There are two presumptions here that don't have to hold at all.


1. Apple "has to" roll out new cores from smallest SoC to bigger SoC.
There is an equally viable path where they roll it it from bigger SoC to smaller one.

For example

M2 Extreme (Quad) on N3 Jan-Feb '23 ( smaller M2 arch that is easier to package)
M2 Ultra on N3 March '23
M2 Max on N3 April '23
[ Skip putting the M2 Pro on N3 and keep it on N5p high volume , low risk ramp ]
A17 on N3 Sept '23 (pilfer the shrunk P and E cores from above , slap some new uncore element ( better ProRes , camera ISP , etc. and call it A17. That is a bit more 'honest' than yet another serving of the same thing. )

Apple would only be putting the Mac Pro at risk eariy in the N3 cycle and those system pricing will be average well over $6K so the SoC have a high market up attached.



Using a high profit margin , low volume die works about as well to 'pipe clean' as new fab process as ' low margin , very high volume ' die. Either use a chunk of the large margins to pay for the higher than desired defect rate. Or 'duck'/avoid the defects by being a smaller chip and lots more dies coming out of a wafer so can afford to amortize in smaller chunks those defective dies.


50 dies per wafer that generate $1000 profit per die generates as much money as
525 dies per wafer that generate $96 profit per die.


Also rolling out the Mac Pro on N5P up against N5P AMD and N4 Nvidia GPUs is just asking for trouble. The iPhone SoC have a larger lead over the competition. At the high end of the worktation market ... M-series doesn't.


2. The M3 does not have to be based on the A16 at all. There is presumption there that the M3 has to come out in 2023. (e.g,, Apple has to put the MBA on some yearly cadence of updates just like the iPhone). Apple doesn't have to do that at all. In fact, they did not do it for the M1 -> M2 transition and things worked out just fine.

A17 on N3 Sept '23
M3 on N3 Feb '24 . ( about ~18 months after M2 )

The A14 and M1 showed up around the same time.
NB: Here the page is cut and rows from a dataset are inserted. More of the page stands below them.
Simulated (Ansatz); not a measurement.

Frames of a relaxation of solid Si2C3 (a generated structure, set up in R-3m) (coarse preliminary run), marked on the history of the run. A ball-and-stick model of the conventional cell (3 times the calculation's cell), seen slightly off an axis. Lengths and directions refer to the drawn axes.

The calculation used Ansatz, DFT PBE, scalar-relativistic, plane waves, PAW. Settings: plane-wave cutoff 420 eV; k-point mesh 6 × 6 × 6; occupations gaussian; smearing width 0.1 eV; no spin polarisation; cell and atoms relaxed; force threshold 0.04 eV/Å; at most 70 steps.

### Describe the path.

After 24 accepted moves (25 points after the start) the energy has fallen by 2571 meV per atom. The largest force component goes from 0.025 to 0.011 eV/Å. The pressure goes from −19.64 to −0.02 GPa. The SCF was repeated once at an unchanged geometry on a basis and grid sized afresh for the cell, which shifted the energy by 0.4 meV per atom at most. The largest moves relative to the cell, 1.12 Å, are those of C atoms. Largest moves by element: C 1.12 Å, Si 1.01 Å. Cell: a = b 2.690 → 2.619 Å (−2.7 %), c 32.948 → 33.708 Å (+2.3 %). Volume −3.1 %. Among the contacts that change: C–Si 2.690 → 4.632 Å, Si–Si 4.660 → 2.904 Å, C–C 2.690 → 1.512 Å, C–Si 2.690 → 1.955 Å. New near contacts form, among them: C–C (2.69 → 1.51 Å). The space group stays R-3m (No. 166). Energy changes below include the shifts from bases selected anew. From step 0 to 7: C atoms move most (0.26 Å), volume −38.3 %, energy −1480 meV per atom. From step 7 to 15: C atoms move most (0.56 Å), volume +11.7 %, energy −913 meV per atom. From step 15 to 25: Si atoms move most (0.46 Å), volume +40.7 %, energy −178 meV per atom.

If the A16 a yet another N5P retread with just about the same microarchitecture then, that is indicative that Apple spent most of their time and money doing something else. Perhaps that is a new AR/VR SoC ( on N3 ?) or some other part of the line up to N3 sooner rather ( Spring '23 ) than later ( Fall '23). Or the cellular modem is a black hole of resources and a distraction.

TSMC N3 comes with some new Technology (FinFlex) which should have a higher learning curve on it. So taking an architecture they have worked the bugs out of and then mainly concentrate on making it small would be a good way to manage risk.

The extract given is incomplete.